For the most part then it's too late.
There are *a lot* of people that started their days on DBs by their own or as another issue clogged to their back. Then they go opensource just because it's easier to start with (no provisions, not a dozen calls to a provider, just an "apt-get install" and you are on your way). Then you look for Postgres; it has a fame of a serious, reliable full-featured database, you start toying with it, having a light look at the manuals (remember: you are either a neophyte or burdened with other tasks; no time or ability to spend the time on a dense manual and start seeing the results next week)... and you go nowhere. Let's try the next one, you say, so you go with MySQL; you install it and within five minutes you get your first "show databases" and "select * from table"; you smile, you feel the strong feedback and there you go. Of course, after a year using MySQL you understand some basic concepts and you could give another try to Posgres, but who cares now? MySQL has the work done for the most part, you know its nuisances and you have invested a lot of time on it.
Hi, I read that "MySQL does not uses several CPUs to execute single query - only multiple connections may benefit from several CPUs.". That was written January 6 2004 by Peter Zaitsev, then a full-time developer at MySQL AB, www.mysql.com. I found the quote at http://lists.mysql.com/benchmarks/45
Does anyone know if PostgreSQL supports a dual or quad CPU when it comes to executing a single query, or if MySQL now supports it?
The reason I ask is that I have a database with tens of millions of records and even 'simple' queries take a long time. Would it be beneficial to buy a 8 core machine, i.e. dual quad, over a single quad cpu?
Thanks for any tips or links!
I'm a great fan of postgres but I ran into an irritating limitation recently; I replicate a database over a large number of very small nodes using slony. I really don't care about the integrity of the slaves - they're read-only to their clients and should I suspect they're corrupt I just reboot (they live in memory and the OS lives on a 1 Gb read-only flash drive). But postgres insists on having a WAL directory (pg_xlog) with chunks of 16MB in it. And that's big if you live in 128MB of ramdisk, and you can't turn that off. I mean, from my reasoning - the WAL isn't really used unless you do recovery; the versions of the data are in the db itself (otherwise we wouldn't need vacuum, now would we ?) So why can't I just configure postgres to not use WAL ? And then if the db is corrupt we just die. No, say the guys on IRC, you just have to recompile it with its hard-defined value of 16MB down to something lower. Yeah right. I'm not interested in hacks - I want a versatile RDBMS.

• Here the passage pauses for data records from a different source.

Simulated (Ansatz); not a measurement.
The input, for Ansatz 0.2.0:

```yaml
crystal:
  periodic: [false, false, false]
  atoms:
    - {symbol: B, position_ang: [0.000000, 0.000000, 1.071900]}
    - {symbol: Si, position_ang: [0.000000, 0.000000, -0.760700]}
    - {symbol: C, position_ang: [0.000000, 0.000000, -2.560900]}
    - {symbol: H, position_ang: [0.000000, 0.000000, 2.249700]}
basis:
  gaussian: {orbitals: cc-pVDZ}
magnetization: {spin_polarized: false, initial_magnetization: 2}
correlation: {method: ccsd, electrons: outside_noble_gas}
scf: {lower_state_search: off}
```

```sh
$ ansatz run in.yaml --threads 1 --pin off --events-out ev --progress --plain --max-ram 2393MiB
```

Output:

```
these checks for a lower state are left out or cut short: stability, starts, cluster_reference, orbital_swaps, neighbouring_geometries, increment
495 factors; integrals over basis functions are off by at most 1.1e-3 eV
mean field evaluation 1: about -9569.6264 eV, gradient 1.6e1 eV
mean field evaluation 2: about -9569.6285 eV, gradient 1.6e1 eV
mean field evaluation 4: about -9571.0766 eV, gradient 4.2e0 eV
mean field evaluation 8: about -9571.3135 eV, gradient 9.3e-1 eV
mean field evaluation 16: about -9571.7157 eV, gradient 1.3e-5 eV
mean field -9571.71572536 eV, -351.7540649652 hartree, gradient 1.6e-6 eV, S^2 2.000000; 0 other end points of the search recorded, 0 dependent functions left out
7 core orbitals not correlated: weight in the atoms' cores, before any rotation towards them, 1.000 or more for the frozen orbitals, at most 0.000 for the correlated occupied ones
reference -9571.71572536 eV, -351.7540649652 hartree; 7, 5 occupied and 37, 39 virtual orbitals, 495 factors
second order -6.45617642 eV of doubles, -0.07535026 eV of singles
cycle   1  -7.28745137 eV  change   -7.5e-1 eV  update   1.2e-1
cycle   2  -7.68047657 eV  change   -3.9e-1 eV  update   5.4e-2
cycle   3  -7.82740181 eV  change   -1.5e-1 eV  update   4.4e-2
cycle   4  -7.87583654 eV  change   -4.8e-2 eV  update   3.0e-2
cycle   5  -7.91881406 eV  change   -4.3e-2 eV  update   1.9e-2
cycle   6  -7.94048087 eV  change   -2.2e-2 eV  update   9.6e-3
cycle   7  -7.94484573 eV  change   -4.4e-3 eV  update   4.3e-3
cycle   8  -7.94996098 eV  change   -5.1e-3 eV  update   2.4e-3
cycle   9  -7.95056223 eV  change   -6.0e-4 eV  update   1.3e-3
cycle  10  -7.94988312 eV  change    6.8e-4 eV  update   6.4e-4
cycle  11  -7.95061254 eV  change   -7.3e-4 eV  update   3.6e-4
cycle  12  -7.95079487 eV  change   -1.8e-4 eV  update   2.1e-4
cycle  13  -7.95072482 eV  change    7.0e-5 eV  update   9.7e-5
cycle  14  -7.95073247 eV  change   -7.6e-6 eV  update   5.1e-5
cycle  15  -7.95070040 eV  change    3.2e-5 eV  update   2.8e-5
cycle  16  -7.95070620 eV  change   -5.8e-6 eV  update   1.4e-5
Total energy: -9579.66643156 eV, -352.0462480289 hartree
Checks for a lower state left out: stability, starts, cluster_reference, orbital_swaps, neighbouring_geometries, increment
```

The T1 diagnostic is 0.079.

Religion is what happens when nature strikes and groupthink goes wrong.
The real advantage that MySQL has right now is the number of packages that are MySQL centric.
You need a Wiki? Odd are that it supports MySQL and can be made to work with Postgres. Need a content management system? Odds are that it was written for MySQL and might work with Postgres. So you probably already have MySQL in house so people tend to go with MySQL even when Postgres is a better solution even if for no other reason than why maintain two databases.
The only reason why we use Postgres for several of our in house programs is because I wrote those before we put up an in house Wiki or other web stuff. Postgres offered row locking back then when MySQL didn't. I loved transactions when I finally got to use them.
The sad thing is that if I did it over today I would probably pick MySQL since it is so popular and now supports row locking and transactions.
Postgres is the better system but it lacks the depth of support that MySQL does. Sort of like BSD vs Windows.